Watch Alice Laussade Explain How She Put The Fun In Philanthropy With Meat Fight.
If Alice Laussade knows one thing to be true, it's that luncheons suck.
“Lunch is like my favorite thing besides breakfast, dinner and snacks,” she says. “But something happens to lunch when you add the letters E-O-N-S to the end of it. Like, ugh.”
We hear her. It's not that helping out a charity is inherently awful but, man, are the abundance of forks, tea cups and fancy dress annoying as all get out. Even worse, they're, like, not fun at all.
Laussade, on the other hand, is a bucket of fun. And when she started Meat Fight six years ago, she wondered if raising money for a good cause couldn't be fun, too. It's something that's made these annual events of hers so successful from the jump. It's also why, with no advertising budget, tickets to the annual barbecue competition sell out in under an hour, why there's a waiting list of people willing to pay to volunteer at the event and why, just last year, Meat Fight raised more than $100,000 for the National MS Society.
It's all part of a concept Laussade calls “funlanthropy,” which was also the subject of a TED Talk she gave on the subject last month at Southern Methodist University. A video from the event was posted to YouTube over the weekend, and it's a pretty interesting watch.
In the talk, Laussade discusses the origins of Meat Fight, how she convinced Nick Offerman to judge the event a couple years back, and where Bacon Skee Ball comes from (among other topics), while managing to pepper in tons of the humor that helped her land a James Beard award for her writing contributions to the Dallas Observer a few years back.
She also puts on blast folks who post “Rock The Vote” jpegs on Facebook and then don't end up voting, boasting that Meat Fight aims to destroy apathy with meat.
And it's true: By making giving fun again, Laussade's managed to start one of the food world's most anticipated annual events from the ground up. To wit, tickets to this month's “Merry Meatmas”-themed sixth offering sold out in a matter of minutes, although donations to the MS Society can still be made here.

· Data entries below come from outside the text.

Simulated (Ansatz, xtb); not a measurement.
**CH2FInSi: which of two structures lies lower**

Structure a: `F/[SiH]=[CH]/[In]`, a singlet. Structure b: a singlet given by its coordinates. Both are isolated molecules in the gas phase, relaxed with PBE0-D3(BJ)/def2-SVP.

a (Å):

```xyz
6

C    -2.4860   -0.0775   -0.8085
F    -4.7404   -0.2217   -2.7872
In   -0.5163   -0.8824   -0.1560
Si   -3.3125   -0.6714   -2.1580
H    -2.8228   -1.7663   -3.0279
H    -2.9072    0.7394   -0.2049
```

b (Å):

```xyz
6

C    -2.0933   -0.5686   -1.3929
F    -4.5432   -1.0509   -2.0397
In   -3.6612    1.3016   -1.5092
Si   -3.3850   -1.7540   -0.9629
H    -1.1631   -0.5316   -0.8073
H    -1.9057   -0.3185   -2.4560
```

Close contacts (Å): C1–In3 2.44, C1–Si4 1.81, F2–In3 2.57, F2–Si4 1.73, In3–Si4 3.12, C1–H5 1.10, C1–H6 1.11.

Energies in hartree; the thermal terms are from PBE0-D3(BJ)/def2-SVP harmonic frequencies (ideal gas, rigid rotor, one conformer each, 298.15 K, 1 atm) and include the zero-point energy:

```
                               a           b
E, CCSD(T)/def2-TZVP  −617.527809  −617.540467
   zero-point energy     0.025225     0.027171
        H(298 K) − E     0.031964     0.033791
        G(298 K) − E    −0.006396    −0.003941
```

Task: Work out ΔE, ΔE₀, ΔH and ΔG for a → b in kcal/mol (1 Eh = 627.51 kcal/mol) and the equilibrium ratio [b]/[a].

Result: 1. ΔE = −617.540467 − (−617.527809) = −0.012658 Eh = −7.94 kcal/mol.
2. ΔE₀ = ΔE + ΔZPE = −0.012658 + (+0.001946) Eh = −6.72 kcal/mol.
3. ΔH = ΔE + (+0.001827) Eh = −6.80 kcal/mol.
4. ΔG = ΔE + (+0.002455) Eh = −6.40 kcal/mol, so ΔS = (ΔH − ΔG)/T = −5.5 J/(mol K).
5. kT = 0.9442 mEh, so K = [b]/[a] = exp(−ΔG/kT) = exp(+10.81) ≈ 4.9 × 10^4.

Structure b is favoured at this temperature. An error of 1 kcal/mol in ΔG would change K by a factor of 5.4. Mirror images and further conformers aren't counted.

Even if you do find yourself on the outside looking in this year while your buddies are posting mouthwatering Instagrams with their sauce-covered phones, there's a bigger take away from the talk that we'd all do well to apply to our lives from here on out.
As Laussade puts it: “Whatever you guys are doing, whatever cause you support, whatever event you're running, please do it — and have fun while you're doing it. For the love of everything meaty.”